Helping symmetric quantum systems survive in an imperfect world
Symmetry principles of classical physics that help keep our solar system stable have an intriguing counterpart in the quantum world, according to new research by a team of physicists from Australia, Italy and Japan.
In everyday life, symmetry is often associated with the idea of beauty. This is equally true in physics, where it relates to the concept of conserved quantities (such as the conservation of energy, meaning energy cannot be created or destroyed). These laws tell us that nature will behave tomorrow much as it behaved yesterday: the earth will continue to rotate around the sun in a stable predictable motion.
But in the real world, symmetries are frequently imperfect and outside influences have an impact on them. In the solar system, the earth's motion is perturbed by the weak gravity of thousands of other bodies. Motivated by questions like these, Kolmogorov, Arnold and Moser showed in the 1960s that certain types of motion enjoy eternal stability against these outside forces, meaning that the earth's orbit will remain stable into the far future. This stability proof is a milestone in classical mechanics and permeates a number of concepts in physics.
Now, collaborators from Macquarie University, Sydney and the University of Bari and Waseda University, Tokyo have identified similar behavior in the dynamics of quantum systems such as atoms and molecules with imperfect symmetry.

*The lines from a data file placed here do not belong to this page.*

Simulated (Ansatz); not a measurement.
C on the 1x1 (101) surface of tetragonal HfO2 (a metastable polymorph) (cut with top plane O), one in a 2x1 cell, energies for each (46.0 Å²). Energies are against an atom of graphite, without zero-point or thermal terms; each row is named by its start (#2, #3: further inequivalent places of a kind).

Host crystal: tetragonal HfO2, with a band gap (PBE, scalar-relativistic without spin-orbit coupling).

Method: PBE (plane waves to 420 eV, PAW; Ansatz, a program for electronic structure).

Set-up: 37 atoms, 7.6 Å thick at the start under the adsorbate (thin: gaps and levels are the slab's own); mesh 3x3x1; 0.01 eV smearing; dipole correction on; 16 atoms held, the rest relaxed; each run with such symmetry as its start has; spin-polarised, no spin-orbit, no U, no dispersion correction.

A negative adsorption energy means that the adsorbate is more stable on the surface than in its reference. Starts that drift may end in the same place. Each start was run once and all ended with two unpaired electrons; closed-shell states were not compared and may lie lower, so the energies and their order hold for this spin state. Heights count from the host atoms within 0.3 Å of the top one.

In a paper published in the journal Physical Review Letters, the team has established rules for when the same kind of stability first defined in the 1960s can be relied on in the quantum world.
According to lead author Macquarie University's Associate Professor Daniel Burgarth, "There is a formal distinction between fundamental, robust symmetries and accidental, fragile ones. The robust symmetries are cornerstones in quantum physics which we can depend on in designing quantum devices. Other symmetries are easily perturbed, and give a quantum system more freedom to undergo unpredictable, and usually undesirable, behavior."
Professor Kazuya Yuasa (Tokyo) explains, "Every quantum system is weakly coupled to numerous others. The whole program of quantum engineering today is about finding ways to constrain the evolution of quantum systems, and prevent the dissipation of information from highly sensitive quantum states. By clarifying exactly which types of symmetries are most insensitive to this decay we hope to identify design strategies for more robust quantum computing, both in hardware and software."